The new rules will limit how much cities will be required to spend on the watchdogs who oversee their reform efforts, provide for additional training for all parties involved and limit the tenure of an overseer to five years unless a court approves more time.

Speaking to the International Association of Chiefs of Police on Monday, Garland said it is no secret that the Biden Justice Department believes in the power of reforming police departments through federal oversight and investigations.

“It is also no secret that the monitorships associated with some of those settlements have led to frustrations and concerns within the law enforcement community,” he said.

Garland tasked Associate Attorney General Vanita Gupta with convening 50 listening sessions on the issue, and the result, he said, is a new set of rules to place guardrails on the monitors.

As for the ballooning costs of monitorships, which are absorbed by local taxpayers, Garland said: “Monitoring is a public service, and there should be no question that the monitors’ commitment is to the department and the community they serve — not to their bottom line.”

The Justice Department typically negotiates the terms of a consent decree with a city whose police department has been found to be in need of reform, and a federal judge ultimately sets the terms of the reform plan.

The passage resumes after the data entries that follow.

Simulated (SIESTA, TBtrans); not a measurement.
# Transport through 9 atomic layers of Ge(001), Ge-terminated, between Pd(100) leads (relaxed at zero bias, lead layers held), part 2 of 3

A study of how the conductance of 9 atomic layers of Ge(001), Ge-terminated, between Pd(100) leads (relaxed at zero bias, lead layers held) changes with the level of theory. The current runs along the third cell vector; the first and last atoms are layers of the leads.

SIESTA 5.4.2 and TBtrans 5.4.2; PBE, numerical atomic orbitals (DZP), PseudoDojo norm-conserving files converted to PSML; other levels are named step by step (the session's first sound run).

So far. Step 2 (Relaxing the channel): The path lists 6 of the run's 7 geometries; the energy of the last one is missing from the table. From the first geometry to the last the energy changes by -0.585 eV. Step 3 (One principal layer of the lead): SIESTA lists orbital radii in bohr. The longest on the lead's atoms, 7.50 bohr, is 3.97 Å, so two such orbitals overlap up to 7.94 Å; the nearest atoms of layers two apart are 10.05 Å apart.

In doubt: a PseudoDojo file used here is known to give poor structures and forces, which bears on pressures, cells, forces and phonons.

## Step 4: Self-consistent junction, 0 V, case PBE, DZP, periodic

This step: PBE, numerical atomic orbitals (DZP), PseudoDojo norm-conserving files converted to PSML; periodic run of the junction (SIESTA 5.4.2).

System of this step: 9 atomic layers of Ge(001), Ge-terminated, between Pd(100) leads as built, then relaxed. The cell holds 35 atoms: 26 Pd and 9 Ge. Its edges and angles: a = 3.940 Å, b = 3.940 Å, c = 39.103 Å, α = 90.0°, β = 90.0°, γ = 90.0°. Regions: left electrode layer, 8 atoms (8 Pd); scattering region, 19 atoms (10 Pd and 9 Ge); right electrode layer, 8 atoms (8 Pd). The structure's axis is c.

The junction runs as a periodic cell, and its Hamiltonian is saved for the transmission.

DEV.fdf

Often the Justice Department takes police departments or cities to court after high-profile police shootings raise questions about whether police are using excessive force or exhibiting a pattern of racially biased behavior, as in the consent decree with the Ferguson, Missouri, police department imposed in 2016 after the fatal shooting of Michael Brown two years earlier.

Former President Donald Trump's Justice Department rarely used consent decrees, launching only one investigation into a police department during the four years. The Biden Justice Department has already used the tool multiple times, most notably in Minneapolis, in response to the death of George Floyd, and most recently in Phoenix.